Kafka Producer in Scala

December 30, 2022January 29, 2019 by Todd M

Kafka Producers are one of the options to publish data events (messages) to Kafka topics. Kafka Producers are custom coded in a variety of languages through the use of Kafka client libraries. The Kafka Producer API allows messages to be sent to Kafka topics asynchronously, so they are built for speed, but also Kafka Producers have the ability to process receipt acknowledgments from the Kafka cluster, so they can be as safe as you desire as well.

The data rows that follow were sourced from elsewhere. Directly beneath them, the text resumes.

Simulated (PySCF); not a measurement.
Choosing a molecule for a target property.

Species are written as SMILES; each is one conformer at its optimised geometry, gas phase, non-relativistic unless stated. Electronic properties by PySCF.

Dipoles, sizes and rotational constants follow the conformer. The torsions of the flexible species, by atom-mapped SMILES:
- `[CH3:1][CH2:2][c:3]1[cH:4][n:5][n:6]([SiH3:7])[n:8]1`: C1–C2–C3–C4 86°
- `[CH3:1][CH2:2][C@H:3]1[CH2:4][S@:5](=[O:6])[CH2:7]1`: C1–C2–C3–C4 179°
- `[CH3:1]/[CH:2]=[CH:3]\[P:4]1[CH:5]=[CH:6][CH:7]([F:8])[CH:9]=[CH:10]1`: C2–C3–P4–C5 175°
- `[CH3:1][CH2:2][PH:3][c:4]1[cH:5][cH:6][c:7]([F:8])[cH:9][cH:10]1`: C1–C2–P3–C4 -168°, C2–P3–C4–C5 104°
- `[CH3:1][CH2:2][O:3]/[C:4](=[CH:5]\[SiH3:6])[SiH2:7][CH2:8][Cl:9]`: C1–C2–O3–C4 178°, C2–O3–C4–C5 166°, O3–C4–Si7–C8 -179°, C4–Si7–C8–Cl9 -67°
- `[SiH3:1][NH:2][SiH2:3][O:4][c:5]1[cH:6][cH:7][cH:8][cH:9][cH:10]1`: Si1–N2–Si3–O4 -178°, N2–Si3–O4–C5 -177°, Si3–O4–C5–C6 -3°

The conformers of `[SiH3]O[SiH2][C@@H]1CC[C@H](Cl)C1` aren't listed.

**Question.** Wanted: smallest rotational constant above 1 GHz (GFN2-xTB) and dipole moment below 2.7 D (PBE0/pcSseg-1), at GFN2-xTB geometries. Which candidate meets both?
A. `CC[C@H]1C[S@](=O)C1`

For a refresher on this, please see What is Kafka?

Objective

In this Kafka Producer tutorial, let’s examine a Kafka Producer example and highlight some of the key features and customization options. It assumes the reader is already familiar with Kafka architectural components such as Producers, Consumers, and Topics. For a list of other Kafka resources, see Kafka Tutorials page.

On the surface, the idea behind a Kafka Producer is simple. Send messages to topics. In Kafka Producer example in this tutorial, we’re going with an easy example of sending to a topic with a single partition. However, in larger environments, the dynamics of optimized Kafka Producer performance changes. For example, in production deployments, we will want to experiment and test different batch sizes, compression and possibly even custom partitioners. Factors which will affect these tests and experiments include the configured replication factor of the topic(s) in question. We’ll touch upon some of these options and design decisions throughout this tutorial.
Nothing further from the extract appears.